Can a Swiss landlord charge a fee if you renounce to rent an apartment?

Say you signed a registration for a flat in Switzerland, but then changed your mind. What, if any, fees are you liable for if you decide to withdraw your application?

Can a Swiss landlord charge a fee if you renounce to rent an apartment?

In some areas of Switzerland, good and reasonably priced rental properties are difficult to come by, so once you find one, you hold on to it for dear life.

But it can also happen that you change your mind for whatever reason and no longer want to proceed with the rental.

What happens then?

Some rental agencies’ registration forms include a clause stating that if you cancel after a contract has been prepared, you have to pay between 150 and 200 to cover administration costs — even if the contract hasn’t yet been signed.

This is ostensibly for all the time and effort that went into preparing the lease.

If you are unfamiliar with Swiss laws, you may feel a duty to pay these fees, believing that if you don’t, Swiss rental police will knock on your door.

But you can relax: apart from the fact that there’s no such thing in Switzerland as “rental police”, you don’t owe the agency or landlord anything.

That is because registrations and applications of any kind —  including those for rental properties — are non-binding until both parties have signed them. Up to this point, an application can be withdrawn without incurring any costs, even if the agency / landlord have you believe otherwise.

READ MORE: REVEALED: The six major Swiss cities where rents are falling

Why are landlords / rental agencies engaging in this practice?

To be fair, not all of them will attempt to make you pay for failing to sign the lease. Those who do are hoping you don’t know your legal rights, especially if you are a foreigner who (they hope) is still green behind the ears when it comes to rental regulations in Switzerland.

However, according to the official site of canton of Geneva (but this rule applies nationally), some exceptions could be admissible.

If applicants are not acting in “good faith” — for instance, by belatedly expressing their refusal to sign the lease and delaying the rental process while other potential tenants are kept waiting —  the landlord could ask to be compensated.

This is not a clear black-and-white situation though, as “good faith” calls for subjective judgements, ones that the landlord or rental agency could not make unless they have proof that candidates’ actions were dishonest — which is also difficult to prove.
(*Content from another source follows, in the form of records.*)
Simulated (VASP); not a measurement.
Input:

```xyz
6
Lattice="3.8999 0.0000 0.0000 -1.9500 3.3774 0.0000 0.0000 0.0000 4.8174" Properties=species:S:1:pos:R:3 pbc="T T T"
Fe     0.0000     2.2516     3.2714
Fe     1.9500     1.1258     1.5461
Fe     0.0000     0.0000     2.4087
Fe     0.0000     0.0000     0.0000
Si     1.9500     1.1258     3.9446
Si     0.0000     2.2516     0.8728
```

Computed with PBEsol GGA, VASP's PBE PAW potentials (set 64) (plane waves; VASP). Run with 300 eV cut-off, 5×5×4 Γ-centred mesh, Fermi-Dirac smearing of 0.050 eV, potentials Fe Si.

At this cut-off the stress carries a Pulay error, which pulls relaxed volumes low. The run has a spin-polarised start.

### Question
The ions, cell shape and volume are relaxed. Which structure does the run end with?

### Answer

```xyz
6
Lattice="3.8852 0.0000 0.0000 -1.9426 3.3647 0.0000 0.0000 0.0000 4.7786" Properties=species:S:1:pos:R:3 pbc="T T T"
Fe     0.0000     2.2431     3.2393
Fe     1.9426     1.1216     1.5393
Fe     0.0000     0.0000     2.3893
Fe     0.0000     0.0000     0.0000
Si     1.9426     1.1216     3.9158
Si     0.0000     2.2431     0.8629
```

But even in this case, the landlord “could only invoice his actual costs: the costs of drafting the lease contract and sending it out, for example”, according to the Swiss Tenants Association (ASLOCA).

You should also inform yourself about what your landlord can and cannot demand of you.

“You have to remember that just because something is written in the lease doesn’t mean it’s true”, ASLOCA said.

“Lease law is protective of the tenant and takes into consideration that the latter does not necessarily have the possibility or the resources to read and carefully negotiate any clause of his lease”.

If uncertain of what your rights and obligations are, this official government site provides useful information and  resources, including who, in your canton of residence, can help in case of a dispute with your landlord.